Fire doors are usually common property
In most NSW strata schemes, the entry door to a lot is a fire door, and fire doors are treated as common property — even the door to your own apartment. That's because the door forms part of the building's fire-separating structure, which protects every resident, not just the occupant of one unit.
Because it's common property, responsibility for maintaining, repairing and replacing it generally sits with the owners corporation, not the individual lot owner.
What the owners corporation must do
The owners corporation is responsible for maintaining the building's essential fire safety measures — including fire doors — and for lodging the building's Annual Fire Safety Statement (AFSS) each year.
In practice that means arranging routine inspection and maintenance, rectifying or replacing any non-compliant fire doors, and keeping records of the work. The actual fire door work is carried out by a fire door contractor; the statutory assessment and sign-off is done by an Accredited Practitioner (Fire Safety).
What this means for lot owners
If you own a unit, the most important thing is simple: don't modify your fire door. Fitting your own deadlock, peephole, kick plate, or painting it can void its compliance and create a cost and safety issue for the whole building.
If you think your door is faulty — it won't self-close, has big gaps, or damaged seals — report it to your strata manager rather than fixing it yourself.

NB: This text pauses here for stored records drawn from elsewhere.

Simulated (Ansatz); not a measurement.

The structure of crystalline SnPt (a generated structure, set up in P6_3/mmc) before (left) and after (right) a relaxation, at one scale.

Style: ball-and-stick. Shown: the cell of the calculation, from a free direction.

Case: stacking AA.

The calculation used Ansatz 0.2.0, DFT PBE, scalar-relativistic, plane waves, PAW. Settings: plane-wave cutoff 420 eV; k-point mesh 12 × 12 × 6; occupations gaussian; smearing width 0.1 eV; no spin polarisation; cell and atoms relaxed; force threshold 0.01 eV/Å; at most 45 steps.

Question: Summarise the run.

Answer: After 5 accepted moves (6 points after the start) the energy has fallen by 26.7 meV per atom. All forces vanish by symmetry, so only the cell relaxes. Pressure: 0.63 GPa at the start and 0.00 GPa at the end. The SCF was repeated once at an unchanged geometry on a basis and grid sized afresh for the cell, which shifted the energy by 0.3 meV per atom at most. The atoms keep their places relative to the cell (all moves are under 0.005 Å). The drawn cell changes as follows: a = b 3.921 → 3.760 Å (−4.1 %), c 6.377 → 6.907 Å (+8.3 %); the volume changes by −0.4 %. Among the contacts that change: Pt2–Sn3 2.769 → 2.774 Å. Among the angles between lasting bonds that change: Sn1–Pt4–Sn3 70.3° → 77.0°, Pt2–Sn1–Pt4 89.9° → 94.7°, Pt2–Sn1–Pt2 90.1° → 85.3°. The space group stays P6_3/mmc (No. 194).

What happens when a fire door fails an inspection
When an inspection flags a non-compliant fire door, the owners corporation arranges rectification. Many faults can be repaired; where a door can't be brought back to standard, it's replaced with a compliant door set.
A good fire door contractor will tell you honestly which doors can be repaired and which need replacing, carry out the work to standard, and give you documentation that supports the building's compliance.
This guide is general information, not statutory advice. For sign-off and compliance decisions, speak with your strata manager and your nominated fire safety practitioner.